That is carried out (rather sketchily :)) on page 48 of Graph Based Logic and Sketches by Bagchi and Wells, here: http://arxiv.org/PS_cache/arxiv/pdf/0809/0809.3023v1.pdf This post http://sixwingedseraph.wordpress.com/2009/05/08/turning-definitions-into-mat... is the first of a projected series to explain the Bagchi-Wells paper in a more how-to-think-about-it style. Charles Wells On Thu, May 21, 2009 at 2:43 PM, John Baez <john.c.baez@gmail.com> wrote:

Dear Categorists -

Andrei Rodin pointed out this paper by Charles Wells:

http://www.cwru.edu/artsci/math/wells/pub/pdf/sketch.pdf

I took a look. In section 4.1 it mentions that people have given a finite limits sketch for cartesian closed categories. I'm curious about how this works, Unfortunately the list of references given here is quite long. Can anyone help me find a reference on a sketch for CCC's?

Best, jb

I have not kept up with the field very well, but I can recommend these works: Peter Johnstone, *Sketches of an Elephant*, Vol. 2, OUP 2003: the chapter on sketches. (I am in rural Wisconsin at the moment asnd don't have access to the book. If OUP would make its pages available to look at on Amazon I could have told you the exact page.) Bagchi and Wells, *Graph Based Logic and Sketches*, here: http://arxiv.org/PS_cache/arxiv/pdf/0809/0809.3023v1.pdf Also Kinoshita, et al 1997, referred to in GBLS. There might be relevant papers since 1993 mentioned in the Elephant, too. Category people: If you can suggest other papers that should be included, let me know soon, and I will revise the sketches paper to include them (and the ones I mentioned above). Charles Wells On Wed, May 20, 2009 at 4:23 PM, <Andre.Rodin@ens.fr> wrote:

Dear Charles and others:

this

http://www.cwru.edu/artsci/math/wells/pub/pdf/sketch.pdf

is your very useful overview of Sketch theory dated back to 1993. I wonder how much it omits today: are there significant research programmes in this field emerged during last 15 years? What should I look at first of all? Many thanks in advance.

Andrei

Dear Andrei, Speaking about research programmes, Makkai's generalized sketches should definitely be mentioned. An easy introduction can be found in A Diagrammatic Logic for Object-Oriented Visual Modeling Zinovy Diskin and Uwe Wolter DOI Bookmark: 10.1016/j.entcs.2008.10.041 It provides references to Makkai's papers and some other sources, and briefly describes some history and motivations. You may skip all sentiments about engineering applications, or do just the opposite -- pay attention to them -- at least, this is what granting agencies like. There are two distinctions from Makkai's sketches: a signature of diagram predicates is a category rather than a set, and semantics is given in terms of functors into sketches rather than from them. ZD 2009/5/20 Andre.Rodin <Andre.Rodin@ens.fr>:

Dear Charles and others:

this

http://www.cwru.edu/artsci/math/wells/pub/pdf/sketch.pdf

is your very useful overview of Sketch theory dated back to 1993. I wonder how much it omits today: are there significant research programmes in this field emerged during last 15 years? What should I look at first of all? Many thanks in advance.

Andrei

Let me make a few clarifying remarks On Fri, May 22, 2009 at 8:44 PM, <Andre.Rodin@ens.fr> wrote:

I came across this recent paper by Diskin&Wolter

http://www.cs.toronto.edu/~zdiskin/Pubs/ACCAT-07.pdf

where the authors propose a version of sketch-based syntax for Computer Science purposes. The main idea here (as far as I understood the paper) is to use sketches as arities of predicates. I heard about similar ideas from Rene Guitart in private conversations (but Rene's approach is algebraic rather than logical).

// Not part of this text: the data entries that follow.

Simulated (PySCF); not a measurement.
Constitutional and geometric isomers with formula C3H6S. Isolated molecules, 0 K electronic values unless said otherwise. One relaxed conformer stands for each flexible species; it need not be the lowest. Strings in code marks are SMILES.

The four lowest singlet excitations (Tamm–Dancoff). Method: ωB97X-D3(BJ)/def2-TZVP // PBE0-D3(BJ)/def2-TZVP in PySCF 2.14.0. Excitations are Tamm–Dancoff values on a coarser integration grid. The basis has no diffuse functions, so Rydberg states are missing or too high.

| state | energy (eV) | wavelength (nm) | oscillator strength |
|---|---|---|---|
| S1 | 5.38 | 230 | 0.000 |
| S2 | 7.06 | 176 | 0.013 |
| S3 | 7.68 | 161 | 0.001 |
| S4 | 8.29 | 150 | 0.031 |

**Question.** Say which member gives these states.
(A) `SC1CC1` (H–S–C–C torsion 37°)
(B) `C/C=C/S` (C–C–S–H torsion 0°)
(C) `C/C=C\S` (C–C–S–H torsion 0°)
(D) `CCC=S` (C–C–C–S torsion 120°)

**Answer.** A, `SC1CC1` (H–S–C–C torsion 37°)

our version of sketches is intended for use in software engineering, not only in computer science. The difference between them is like the difference between, say, electrical engineering and physics. Predicate arities may be objects of any a priori chosen good category, e.g., sketches built in a previous step, but this is not the main idea. Relation of Makkai's generalized sketches to classical sketches is, roughly, like relation of a general first-order theory a la Tarski to a particular family of theories like, e.g., lattice theory. The former provide a general framework, in which the user can define any theory she likes. The latter is a family of particular instantiations of the framework. The fact that this family is expressive enough to specify any structure is another story. A first-order signature contains operation and predicate symbols. Similarly, a generalized sketch signature may contain operation symbols too (whose arities are In-Out spans). Definitions and some details can be found in Report referenced as [6] in the paper above. ZD Looking at GBLS briefly I couldn't immediately grasp if your and

Atish Bagchi's approach to graph-based logic is based on similar ideas or your approach is quite different. I certainly should read GBLS more carefully for discussing it but I would grateful for a hint.

Andrei

Selon Charles Wells <charles@abstractmath.org>:

...

I have not kept up with the field very well, but I can recommend these works:

Peter Johnstone, *Sketches of an Elephant*, Vol. 2, OUP 2003: the chapter on sketches.  (I am in rural Wisconsin at the moment asnd don't have access to the book.  If OUP would make its pages available to look at on Amazon I could have told you the exact page.)

Bagchi and Wells, *Graph Based Logic and Sketches*, here:

http://arxiv.org/PS_cache/arxiv/pdf/0809/0809.3023v1.pdf

Also Kinoshita, et al 1997, referred to in GBLS.  There might be relevant papers since 1993 mentioned in the Elephant, too.

Category people:  If you can suggest other papers that should be included, let me know soon, and I will revise the sketches paper to include them (and the ones I mentioned above).

Charles Wells

On 25/05/09 3:03 PM, "John Baez" <john.c.baez@gmail.com> wrote:

Steve Lack writes:

You ask about a sketch for cartesian closed categories. Have a look at

...

at the paper "A presentation of topoi as algebraic relative to categories or graphs (Dubuc-Kelly, J. Alg. 81: 420-433, 1983). This describes something even tighter: the category of cartesian closed categories is monadic over the category of graphs.

Thanks!

And thanks to everyone else for their helpful comments. I'm behind on answering my emails.

In this approach, does each pair of objects in a ccc come with a chosen product and exponential? Are the morphisms of ccc's are required to preserve these on the nose?

Yes, that's right on both counts, but see below.

At first I was a bit shocked to hear of a sketch for ccc's, because the internal hom is contravariant in one variable. But I guess that as long as we treat ccc's purely 1-categorically that's no problem. But then I guess we pay the price of "undue strictness". Right?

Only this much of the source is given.